In a new report issued Wednesday, State Comptroller Yosef Shapira lambasted the Israel Police for failing to implement the conclusions drawn from its botched handling of the 2014 kidnapping and murder of three Israeli teenegers, which led to a war in Gaza that summer.
Eyal Yifrach, Gil-ad Shaer and Naftali Frenkel were abducted by Palestinian terrorists while hitchhiking near Hebron on June 12, 2014. Their bodies were discovered several weeks later.
The abduction was carried out by a Hamas cell in Judea and Samaria, exacerbating tensions between Israel and the Hamas leadership in the Gaza Strip and leading to the 50-day clash dubbed Operation Protective Edge.
It later emerged that after the three teens had been abducted, one of them had called the Israel Police from the terrorists' car, but the operator dismissed the call as a prank. The police blunder elicited extensive criticism and was supposed to have sparked a comprehensive protocol overhaul.
But according to the report, the police have taken only minor steps to address the incident, dismissing a number of officers. The report says that although the Judea and Samaria emergency call center now has more operators, they have not undergone the necessary training.
This undercuts police activities throughout the region, Shapira said. On top of that, procedures for handling calls have not been updated for the past 16 years.
"The procedures have become meaningless," the report says.
Shapira also criticized the fact that the Judea and Samaria police have their own mechanism for investigating clashes with Palestinian rioters that result in deaths, rather than being subordinate to the Justice Ministry's Police Internal Investigations Department.
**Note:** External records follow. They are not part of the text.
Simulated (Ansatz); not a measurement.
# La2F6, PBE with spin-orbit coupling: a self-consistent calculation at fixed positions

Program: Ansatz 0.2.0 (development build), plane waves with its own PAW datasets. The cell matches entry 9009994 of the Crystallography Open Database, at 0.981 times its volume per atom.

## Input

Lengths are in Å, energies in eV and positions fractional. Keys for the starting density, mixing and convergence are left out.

In a separate report, Shapira condemned the Israel Defense Forces' Hannibal Protocol, the order to combat units to use overwhelming force to prevent a soldier from being abducted, even at the risk of killing that soldier.
The protocol was used most recently in the 2014 Gaza conflict, following the abduction of Israeli soldier Lt. Hadar Goldin in Rafah. The Palestinians said the protocol led to heavy civilian casualties and Israel later determined that Goldin had been killed in battle. Goldin's remains have not been recovered, and an investigation into the troops' actions is still underway.
The IDF introduced a revised version of the Hannibal Protocol last year.
But Wednesday's report said the protocol was unclear about "the value of an abducted soldier's life." It said different units of the military had differing versions of the protocol.
The report also said the order did not "explicitly" mention the need to respect two key principles of international law: distinguishing between military and civilian targets, and using proportional force against a threat. It recommended that the principles be clearly reiterated as part of any future procedure.
The IDF said Wednesday it welcomed the comptroller's report and would study its findings. It said a "significant portion" of the recommendations had already been addressed, and a new set of procedures for soldier abductions was approved in early 2017.